In 2001, the global market for PV panels and equipment was valued at $2 billion. Worldwide in 2000, solar, geothermal, wind, combustible renewables, and burning garbage and other wastes collectively provided 1.6% of electricity production, according to the International Energy Agency (IEA) in Paris. In its World Energy Outlook 2002, IEA described two scenarios for world energy demand and supply until 2030. One scenario assumes only the continuation of current government measures to stimulate sustainable-energy supply and demand. In it, fossil fuels continue to meet more than 90% of energy demand. All renewables except hydropower grow by 3.3% annually, but they will not meet a large share of the total energy demand because of their low-percentage base. Carbon dioxide (CO2) emissions will grow 70% by 2030 to 38 billion metric tons annually.
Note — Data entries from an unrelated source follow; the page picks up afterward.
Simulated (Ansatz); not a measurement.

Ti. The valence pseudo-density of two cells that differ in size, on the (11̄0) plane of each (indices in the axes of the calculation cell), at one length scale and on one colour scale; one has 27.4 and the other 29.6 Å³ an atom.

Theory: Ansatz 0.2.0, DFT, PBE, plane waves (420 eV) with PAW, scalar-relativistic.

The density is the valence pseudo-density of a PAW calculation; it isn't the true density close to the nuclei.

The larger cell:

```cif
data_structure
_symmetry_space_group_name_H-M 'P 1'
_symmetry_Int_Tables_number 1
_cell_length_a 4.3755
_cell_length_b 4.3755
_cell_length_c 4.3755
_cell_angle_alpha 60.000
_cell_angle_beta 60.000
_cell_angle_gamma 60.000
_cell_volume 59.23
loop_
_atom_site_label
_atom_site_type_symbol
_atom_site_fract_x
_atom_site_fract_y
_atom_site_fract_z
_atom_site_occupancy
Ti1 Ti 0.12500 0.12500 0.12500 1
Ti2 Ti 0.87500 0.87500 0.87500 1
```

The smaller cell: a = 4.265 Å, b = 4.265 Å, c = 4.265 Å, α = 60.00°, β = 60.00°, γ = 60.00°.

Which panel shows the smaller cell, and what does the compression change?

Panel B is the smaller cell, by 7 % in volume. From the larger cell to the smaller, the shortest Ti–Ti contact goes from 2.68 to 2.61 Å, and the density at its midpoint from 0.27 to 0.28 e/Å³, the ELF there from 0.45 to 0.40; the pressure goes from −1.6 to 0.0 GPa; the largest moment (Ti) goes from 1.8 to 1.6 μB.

In the alternative scenario, governments will implement policies such as promoting energy efficiency, the use of cleaner energy sources, and reducing the environmental impact of producing and burning fossil fuels. Compared with1990, those changes would result in an estimated 16% fewer CO2 emissions in 2030—a year when the United Nations estimates the world population will be about 8.3 billion—in part because renewable energy sources will grow rapidly.
Current applications of PV solar panels include providing power to spacecraft and isolated villages in developing countries, solar-energy systems in homes and buildings in Western countries (Figure 1), and even powering the lamps of remote lighthouses. “Especially where there is no connection to the grid, solar energy is easily cheaper than small-scale electricity production with a diesel generator, to give an example,” Karg says. “For electricity production in rural areas in developing countries, solar is the cheaper alternative. To achieve more, we need breakthroughs in large-scale storage of electricity, and solar must be developed in combination with wind, biomass, energy-storage systems, and fossil fuels.”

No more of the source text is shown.